Ad Space – Early Days of the Trix Rabbit

You are now entering Ad Space, a realm of commercials, brought before us so we might examine how they work, and discuss why we both love and hate them so. So it is written …

The Product:
Trix cereal

The Promotion:

The Pitch:
Enjoy Trix cereal, and laugh at the silly rabbit who doesn’t get any. Laugh at him!

The Trix Rabbit has evolved a lot over the decades. Most of us are probably familiar with him as this energetic trickster character, always hatching one scheme or another to steal some kids’ Trix cereal away. But in his origins here … he’s the Charlie Brown of cereal mascots.

In his debut commercial, he doesn’t even make an effort to get Trix. He’s holding a box of Trix cereal in his hands, but passes it over to the kids with weary resignation. Because Trix are for kids, you see, not rabbits, and he must abide by that rule, even as it denies him all the pleasure in the world, even as he sits dejected on the ground while the kids talk about how wonderful Trix cereal is.

In the second commercial, he finds a genie’s lamp, a magic device to make impossible dreams possible … but even a genie won’t let him have a box of Trix cereal, snatching it away from him at the last moment.

And in the third commercial, all he wants to do is dream of having Trix. Not even eat it, just in his nighttime slumber imagine what it would be like to eat Trix. And even that is denied to him. Even in his dreams, he can never be allowed to forget the sad, rigid order of things.
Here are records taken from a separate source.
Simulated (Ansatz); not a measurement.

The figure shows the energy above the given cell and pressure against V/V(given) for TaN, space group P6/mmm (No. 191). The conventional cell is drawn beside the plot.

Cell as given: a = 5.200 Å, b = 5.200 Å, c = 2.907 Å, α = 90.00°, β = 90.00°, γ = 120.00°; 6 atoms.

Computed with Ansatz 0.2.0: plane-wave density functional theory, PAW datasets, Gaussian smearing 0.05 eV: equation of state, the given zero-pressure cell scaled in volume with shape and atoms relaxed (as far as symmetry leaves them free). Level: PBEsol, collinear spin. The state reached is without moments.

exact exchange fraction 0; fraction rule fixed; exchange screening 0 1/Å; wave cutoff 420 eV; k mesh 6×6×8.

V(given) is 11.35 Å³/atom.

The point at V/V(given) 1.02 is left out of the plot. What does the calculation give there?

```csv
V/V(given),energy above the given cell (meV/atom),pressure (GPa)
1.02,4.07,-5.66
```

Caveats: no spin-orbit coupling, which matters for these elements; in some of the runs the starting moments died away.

It’s a thoroughly depressing take on a cartoon cereal mascot for kids. I find them hilarious, much funnier than most of the later Trix commercials, but it’s not surprising they quickly reimagined the rabbit as more of a Wile E. Coyote figure. Going isn’t-it-funny-how-depressing-this-is? … probably not the best way to sell brightly colored, sugary cereal. Bit of a disconnect.